The function defined by $$f(x)=\begin{cases}
\frac{1}{q} & x=\frac{p}{q}\in\mathbb{Q}, (p,q)=1 \\
0 & x\in\mathbb{I}
\end{cases}$$ is continuous at every irrational in $]0,+\infty[$, but discontinuous at every rational in $]0,+\infty[$.
Proof that it's continuous at every non-negative irrational:
Let $b>0$ be irrational and $\varepsilon>0$. We have to show that there exists a $\delta>0$ such that $$|x-b|<\delta\implies |f(x)-f(b)|<\varepsilon.$$ By the archimedian property, there exists a natural number $n_0$ such that $\frac{1}{n_0}<\varepsilon$.
The interval $(b-1,b+1)$ contains finitely many rationals with denominator smaller than $n_0$.
Therefore, we can choose a $\delta>0$ sufficiently small such that the interval $(b-\delta,b+\delta)$ does not contain any rational with denominator smaller than $n_0$.
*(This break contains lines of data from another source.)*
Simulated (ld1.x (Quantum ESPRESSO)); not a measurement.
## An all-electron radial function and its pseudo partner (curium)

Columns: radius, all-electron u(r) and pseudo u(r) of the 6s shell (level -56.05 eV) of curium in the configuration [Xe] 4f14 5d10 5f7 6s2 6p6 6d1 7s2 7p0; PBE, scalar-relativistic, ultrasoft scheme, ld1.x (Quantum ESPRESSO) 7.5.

It follows that, for $|x-b|<\delta$ with $x>0$, we have $$|f(x)-f(b)|\leq\frac{1}{n_0}<\varepsilon.$$
I was able to understand the proof, but how can I show that the interval $(b-1,b+1)$ contains finitely many rationals with denominator smaller than $n_0$?
Best Answer
Well.. this is an interval of length $2$. Fractions with denominator $2$ are within a $1/2$ distance from each other, so no more than $4$ of those within the given interval. Fractions with denominator $3$ are $1/3$ distance from each other, so no more than $6$ etc. Fractions with denominator less than a given $n_0$ are a finite number by the same reasoning.